After five years of service cuts and rapid fare hikes, people who ride TriMet are getting a measure of relief.
The regional transit agency’s board voted Wednesday to bring 10 of its 12 frequent-service bus lines — the 6, 8, 9, 12, 14, 15, 33, 54/56, 57 and 75 buses — back up to the agency’s standard of 15 minutes or fewer between buses during midday hours. (TriMet’s two most-ridden lines, the 4 and 72, already meet that standard.)
It’s also considering an advocacy group’s campaign to extend transfer times from two to three hours, softening the bite of recent fare hikes for people who pay cash for short round trips.
We’ve been watching TriMet’s budget rollercoaster for years, asking in both 2011 and 2012 whether worse transit would lead to more biking. And though the answer is complicated, years of transit cuts since 2008 don’t seem to have done much to citywide biking rates, which haven’t budged since 2008.
The agency says the additional bus service-hours required will cost about $3.1 million annually, counting additional fare revenue on the lines. Bringing every frequent bus line back to its 2008 frequencies during both day and evening hours would cost more: a total of about $7.8 million, the agency figures.
TriMet’s annual operations budget, which doesn’t include new construction, is $489 million, two-thirds of which goes to driving and maintaining its buses and light rail lines.
“My focus has been to restore Frequent Service, and I’m so pleased we found savings in our current budget to allow us to reinvest in this network,” TriMet General Manager Neil McFarlane wrote in the agency’s news release.
Bus Riders Unite, the transit riders’ group organized by OPAL Environmental Justice, applauded what its associate director called an “incremental” service improvement, but said that frequent bus service should be coupled with extending fare transfer times to three hours, long enough for more midday round trips and multi-transfer rides across the region.
Though the relationship between biking and transit is hard to pin down, every city in the developed world that’s known for good biking also has frequent, reliable and popular mass transit.

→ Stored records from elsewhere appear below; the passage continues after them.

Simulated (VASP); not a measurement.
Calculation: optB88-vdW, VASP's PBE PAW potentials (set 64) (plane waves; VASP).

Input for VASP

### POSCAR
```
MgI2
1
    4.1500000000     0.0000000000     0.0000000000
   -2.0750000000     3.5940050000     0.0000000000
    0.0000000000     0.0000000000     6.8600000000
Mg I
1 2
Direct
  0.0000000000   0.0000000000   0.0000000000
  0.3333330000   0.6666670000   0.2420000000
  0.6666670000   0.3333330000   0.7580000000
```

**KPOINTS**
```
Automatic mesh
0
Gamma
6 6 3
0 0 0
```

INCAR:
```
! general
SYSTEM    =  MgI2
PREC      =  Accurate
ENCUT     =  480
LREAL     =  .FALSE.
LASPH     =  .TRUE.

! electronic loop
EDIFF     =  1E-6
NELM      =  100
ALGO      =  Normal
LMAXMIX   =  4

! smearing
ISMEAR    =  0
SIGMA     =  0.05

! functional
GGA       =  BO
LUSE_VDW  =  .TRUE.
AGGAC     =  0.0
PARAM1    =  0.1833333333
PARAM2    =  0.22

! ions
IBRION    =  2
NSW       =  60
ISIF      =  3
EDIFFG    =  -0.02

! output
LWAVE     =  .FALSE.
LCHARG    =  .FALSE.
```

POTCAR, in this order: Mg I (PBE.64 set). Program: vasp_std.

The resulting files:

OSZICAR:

“While there are many good reasons to increase frequent service lines, equity isn’t one of them,” OPAL Associate Director Vivian Satterfield wrote. “Some frequent service lines serve a lot of low-income people and people of color, but others don’t. … The equity case for longer transfer times is quite clear, and is an essential complement to incremental service changes.”
Extending transfer times would have the biggest appeal for people who don’t ride transit enough to buy monthly or weekly passes, who don’t have enough money at one time to buy a pass, or who frequently use it for round trips that aren’t work commutes.
Satterfield said she was “confident” that a board member would introduce a formal proposal next month to extend transfer times, and that the board seems open to “tackling” the issue.
Though the relationship between biking and transit is hard to pin down, every city in the developed world that’s known for good biking also has frequent, reliable and popular mass transit. That may be because bike and transit trips combine with each other well; it may be because, in combination, they make car ownership less important; and it may be because good transit helps free up road space that can be used to improve biking.
As we write frequently, people aren’t obsessively loyal to one mode or another; they switch fluidly among buses, cars, bikes, feet and skating based on lots of factors. Back in 2009, just before TriMet started hacking into its frequent service buses, we wrote that Portland was “primed for a low-car diet.” Hopefully these moves by TriMet are among the many factors it’ll take to get us back on that wagon.